Since the Middle East peace talks broke off last summer, following the failure of U.S. President Bill Clinton’s high-profile Camp David initiative, there have been fears that mounting frustrations would explode in violence. Those fears were realized last week when tensions boiled over in Jerusalem. Over 50 people have been killed in the aftermath of a visit to a disputed shrine by rightwing Israeli leader Ariel Sharon. The violence — virtually a war — has stopped the peace process in its tracks. The fighting cannot be allowed to roll it back.
Few individuals are more despised in the Arab world than Mr. Sharon, leader of the Likud party. He was defense minister in 1982 and oversaw Israel’s invasion of Lebanon, which led to the murder of hundreds of Palestinians when Lebanese Phalangist forces entered the refugee camps of Sabra and Shatilla. He was forced from office when an official Israeli government inquiry found him responsible for the killings. His political career was resurrected after the defeat of his Likud rival, former Prime Minister Benjamin Netanyahu, in elections by Prime Minister Ehud Barak. The two men are now fighting for control of their party.
The violence began after Mr. Sharon visited the Old City of Jerusalem. He led a group of Israelis to the Temple Mount, considered by Jews to be the most sacred site in the world. The temple was destroyed by Romans and on its ruins Muslims later built the Haram As-Sharif mosque, a shrine that is just as holy to the followers of Islam. Muslims administer the site, but Jews are allowed to visit the Temple Mount. Mr. Sharon’s visit was intended to reaffirm Israel’s sovereignty over the site — a pointless effort, since Israel’s claim to the Temple Mount has not been challenged.
Violence followed immediately, and it spread quickly throughout Palestinian territory in the West Bank and Gaza Strip. It has also escalated in intensity, graduating from rock-throwing to the use of automatic weapons. Israel has deployed tanks and helicopter gunships. The death toll now exceeds 50 and over 1,000 people have been injured. In one heart-rending scene captured on film, a young Arab boy was shot and killed while cowering in his father’s arms. Arabs in Israel have called a general strike in support of the Palestinians. Tensions between Israel’s Jewish and Arab communities have reached intolerable levels as decades of grievances are being vented.

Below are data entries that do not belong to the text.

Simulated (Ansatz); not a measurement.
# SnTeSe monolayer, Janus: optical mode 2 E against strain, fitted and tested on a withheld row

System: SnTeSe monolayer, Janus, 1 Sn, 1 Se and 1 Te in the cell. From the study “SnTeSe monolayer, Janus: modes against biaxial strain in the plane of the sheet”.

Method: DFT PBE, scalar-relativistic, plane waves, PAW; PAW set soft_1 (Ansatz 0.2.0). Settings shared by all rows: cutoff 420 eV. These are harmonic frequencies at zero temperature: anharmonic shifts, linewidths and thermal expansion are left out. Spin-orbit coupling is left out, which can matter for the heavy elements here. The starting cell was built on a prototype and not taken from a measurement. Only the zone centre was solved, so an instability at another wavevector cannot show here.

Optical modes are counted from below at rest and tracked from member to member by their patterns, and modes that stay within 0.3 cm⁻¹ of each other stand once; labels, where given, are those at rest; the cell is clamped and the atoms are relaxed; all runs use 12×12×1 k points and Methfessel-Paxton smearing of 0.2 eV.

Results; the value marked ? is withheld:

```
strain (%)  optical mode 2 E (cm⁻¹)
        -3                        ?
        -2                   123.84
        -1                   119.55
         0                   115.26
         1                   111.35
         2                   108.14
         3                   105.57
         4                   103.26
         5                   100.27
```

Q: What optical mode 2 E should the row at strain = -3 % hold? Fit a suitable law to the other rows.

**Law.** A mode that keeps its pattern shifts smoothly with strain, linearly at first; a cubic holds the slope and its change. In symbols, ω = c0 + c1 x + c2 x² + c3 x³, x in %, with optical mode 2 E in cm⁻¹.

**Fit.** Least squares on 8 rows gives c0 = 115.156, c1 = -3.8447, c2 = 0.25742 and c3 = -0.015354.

Palestinian Authority President Yasser Arafat had hoped to use the threat of violence to strengthen his hand in negotiations with Mr. Barak. He has badly miscalculated. The anger felt by Palestinians cannot be controlled. There is evidence that Palestinian security forces attempted to enforce the ceasefire agreed upon on Tuesday, but the anger that is driving the protesters cannot be contained. In such circumstances, a collapse of the ceasefire was inevitable.
Mr. Barak and Mr. Arafat are meeting with U.S. Secretary of State Madeleine Albright in Paris, but there are few hopes of ending the stalemate. While all involved have now had a taste of what a full-scale breakdown in the peace process would mean, the room for compromise has been diminished.
Mr. Barak has made it plain that he will not be forced to negotiate by the threat of violence. Mr. Arafat’s willingness to play that card, coming only days after he met with the Israeli prime minister, may have damaged his credibility with the man with whom he must strike a deal. The Israeli prime minister has also been weakened domestically. Any agreement must be approved by the Israeli Parliament and the Israeli people. The violence only hardens Israeli fears about the reliability of Palestinians as a partner in peace.
Finally, the fighting has reinforced suspicions and arguments over control of Jerusalem, the single most divisive issue in the peace talks. Muslims have made it plain that they have a powerful emotional claim to the holy sites in the Old City. Israelis will counter that they must have control over Temple Mount out of fear of being excluded. It is increasingly apparent that the city will have to be divided or put under some form of international control if there is to be a genuine peace.
The threat of a serious breakdown in the peace process is real. The trust that has provided a foundation for progress has been stretched to the breaking point. It is unclear whether Mr. Arafat can control the furies he has unleashed. Governments in neighboring countries are reportedly worried about unrest as their own citizens make common cause with the Palestinians. Those fears must drive the negotiators to work for peace. This unrest is a hint of what is in store if they break down for good.